John Paul called for rigorous research into church actions over the centuries.”The recognition of historic sins supposes taking a stand on events as they really happened, and only calm and complete historical reconstruction can make that emerge,”the pope said. The church, he said,”is inclined to distrust generalized sentences of absolution or condemnation in respect to the various historical epochs.” Warning that”an easy historical relativism would be suspect if not useless,”the pope said the church must examine the past and recognize its mistakes”so that they might be lessons for a future of purer testimony.”

U.S. Catholic delegation concludes visit to Vietnam

(RNS) The chairman of the U.S. Catholic Conference’s international policy committee says although Vietnam has made some progress on religious freedom, more is needed.

Archbishop Theodore McCarrick of Newark, N.J., speaking with Reuters news service Wednesday (Sept. 1) at the end of a historic 10-day visit to the southeast Asian nation, said the Hanoi government has eased some restrictions on Catholic church activities, including the ordination of priests.”There are a lot of good signs,” he said. “However, there are still things that need to be worked on. Even though there have been more priests ordained, there’s still many people not being allowed to go into the seminary system. There are hundreds of people waiting for permission to go into the seminaries.” Vietnam has long been criticized by the United Nations, the U.S. State Department and various religious and human rights groups as having one of the worst records of any nation when it comes to limiting religious freedom.


The visit by McCarrick and three other bishops was the first by a delegation of American Catholic officials since the end of the Vietnam War in 1975.

With McCarrick were Bishop Joseph A. Fiorenza of Galveston-Houston, president of the USCC and National Conference of Catholic Bishops; Auxiliary Bishop John H. Ricard of Baltimore, chairman of the board of Catholic Relief Services; and Bishop John S. Cummins of San Diego, a member of the USCC’s committee on migration.

The group met with leaders of Vietnam’s 8 million-strong Catholic Church, the second largest in southeast Asia after the Philippines. They also met with some government officials and participated in a Mass in Ho Chi Minh City, formerly Saigon.

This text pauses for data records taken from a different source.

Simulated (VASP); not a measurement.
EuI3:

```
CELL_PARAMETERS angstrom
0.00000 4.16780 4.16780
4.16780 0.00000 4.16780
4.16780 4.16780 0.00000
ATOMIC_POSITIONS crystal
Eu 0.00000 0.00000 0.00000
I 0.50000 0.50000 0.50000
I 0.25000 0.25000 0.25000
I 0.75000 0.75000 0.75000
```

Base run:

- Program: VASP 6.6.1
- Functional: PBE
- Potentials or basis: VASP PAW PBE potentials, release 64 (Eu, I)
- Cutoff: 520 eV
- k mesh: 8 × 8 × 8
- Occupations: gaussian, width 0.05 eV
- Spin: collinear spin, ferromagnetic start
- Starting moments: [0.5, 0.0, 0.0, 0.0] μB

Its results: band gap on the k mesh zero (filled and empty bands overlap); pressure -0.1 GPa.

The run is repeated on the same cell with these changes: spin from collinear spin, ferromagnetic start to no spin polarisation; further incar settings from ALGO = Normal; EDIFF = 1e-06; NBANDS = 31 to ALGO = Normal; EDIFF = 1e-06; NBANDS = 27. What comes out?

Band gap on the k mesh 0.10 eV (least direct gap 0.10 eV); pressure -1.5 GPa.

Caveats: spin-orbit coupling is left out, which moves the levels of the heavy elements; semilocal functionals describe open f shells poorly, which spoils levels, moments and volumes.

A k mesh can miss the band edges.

Israeli official: Thefts of biblical artifacts up as millennium nears

(RNS) The millennium has prompted a sharp increase in the illegal trade of biblical-era artifacts in Israel, according to an official of the Israel Antiquities Authority.”We are now seeing a trend of antiquity dealers wanting to stock up on as many objects as possible because they feel that in the year 2000 there will be a bigger demand by pilgrims for these objects,”said Amir Ganor, who heads the Israeli agency’s theft prevention division.

Ganor told Biblical Archaeology Review magazine that”the hottest items”are oil lamps and coins from the first century A.D. and Byzantine-era bronze crosses.”What more important souvenir can a pilgrim coming here for the year 2000 take back with him than an oil lamp from the time of Jesus? For $15 or $25 he can have a good souvenir,”Ganor said in an interview published in the magazine’s September/October issue.

Arrests in Israel for antiquities theft have more than quadrupled since 1996, when only four such arrests were made. Last year 18 people were arrested for antiquities theft. Four more were arrested during the first half of 1999.


Ganor said his agency has stepped up its surveillance of archaeological sites.

Under Israeli law, 70 licensed antiquities dealers are allowed to buy and sell the artifacts. However, Ganor said about 90 percent of the items the legal dealers handle is stolen merchandise taken from plundered archaeological sites _ although legally proving the items are stolen is often impossible.

Many of the thieves are Israelis working with Palestinians who hide the stolen items in areas controlled by the Palestinian Authority before smuggling them back into Israel, Ganor said.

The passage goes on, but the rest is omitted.